27+ paper examples, study guides & outlines
Anton Chekhov, the nineteenth-century Russian short story writer and playwright, appears across a wide range of undergraduate and graduate courses in world literature, comparative literature, and drama. His work is academically compelling because it resists easy moral conclusions, placing ordinary characters under quiet psychological pressure and letting meaning emerge through subtext rather than explicit statement. Works such as The Cherry Orchard and stories like "The Lady with the Dog" are frequently assigned because they raise enduring questions about love, isolation, family, and the difficulty of change — themes that invite sustained critical analysis rather than simple summary.
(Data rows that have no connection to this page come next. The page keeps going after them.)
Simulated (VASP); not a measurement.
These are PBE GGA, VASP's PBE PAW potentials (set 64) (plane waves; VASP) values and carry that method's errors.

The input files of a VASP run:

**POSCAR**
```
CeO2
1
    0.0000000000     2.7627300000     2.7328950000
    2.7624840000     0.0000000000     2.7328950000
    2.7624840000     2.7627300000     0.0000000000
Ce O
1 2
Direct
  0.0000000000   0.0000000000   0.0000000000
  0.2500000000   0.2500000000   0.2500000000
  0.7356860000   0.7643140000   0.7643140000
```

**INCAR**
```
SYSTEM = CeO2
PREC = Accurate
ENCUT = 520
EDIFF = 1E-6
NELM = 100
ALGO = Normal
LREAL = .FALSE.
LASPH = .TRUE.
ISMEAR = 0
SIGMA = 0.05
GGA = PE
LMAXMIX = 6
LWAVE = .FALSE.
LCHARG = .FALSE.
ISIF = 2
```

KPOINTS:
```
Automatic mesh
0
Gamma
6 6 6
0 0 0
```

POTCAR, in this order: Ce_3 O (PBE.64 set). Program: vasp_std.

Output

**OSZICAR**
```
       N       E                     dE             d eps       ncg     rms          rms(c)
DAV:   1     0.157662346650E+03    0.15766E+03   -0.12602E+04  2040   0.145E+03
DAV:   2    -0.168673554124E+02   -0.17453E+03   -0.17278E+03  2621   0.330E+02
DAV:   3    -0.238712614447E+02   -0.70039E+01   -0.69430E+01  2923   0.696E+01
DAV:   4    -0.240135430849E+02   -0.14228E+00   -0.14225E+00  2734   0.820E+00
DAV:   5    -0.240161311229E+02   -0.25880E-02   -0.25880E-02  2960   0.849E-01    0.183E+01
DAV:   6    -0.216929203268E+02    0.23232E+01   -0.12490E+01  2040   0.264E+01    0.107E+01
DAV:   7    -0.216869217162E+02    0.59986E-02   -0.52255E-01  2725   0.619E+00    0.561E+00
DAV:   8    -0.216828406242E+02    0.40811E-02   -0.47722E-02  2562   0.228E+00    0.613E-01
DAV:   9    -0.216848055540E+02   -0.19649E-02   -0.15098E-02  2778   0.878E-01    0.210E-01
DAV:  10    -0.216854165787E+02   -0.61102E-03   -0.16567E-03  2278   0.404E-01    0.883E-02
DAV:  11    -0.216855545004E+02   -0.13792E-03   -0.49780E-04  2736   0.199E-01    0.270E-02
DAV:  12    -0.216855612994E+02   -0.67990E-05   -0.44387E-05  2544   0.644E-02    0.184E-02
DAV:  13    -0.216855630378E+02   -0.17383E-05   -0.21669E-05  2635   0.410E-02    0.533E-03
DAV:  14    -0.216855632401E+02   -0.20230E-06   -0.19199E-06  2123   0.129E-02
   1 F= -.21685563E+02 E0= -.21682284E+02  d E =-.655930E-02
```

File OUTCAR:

Student papers on Chekhov take several distinct approaches. Comparative essays set his work alongside other canonical authors and texts, including Joyce Carol Oates and Raymond Carver, examining how writers across different traditions handle character, authenticity, and psychological realism. Some papers focus on a single Chekhov story or play, offering close readings of how characters relate to the past and resist or seek transformation. Others adopt a thematic lens — particularly isolation and identity — tracing those concerns across multiple works read together in a world literature context.
A strong essay on Chekhov needs a focused, arguable thesis rather than a general observation that he depicts "realistic characters." The most persuasive papers ground claims in specific moments of dialogue, action, or omission, since Chekhov's technique depends heavily on what characters do not say. Evidence drawn from the text carries far more weight than biographical background. The most common pitfall is treating his open endings as unresolved flaws rather than deliberate, meaning-bearing choices worth analyzing directly.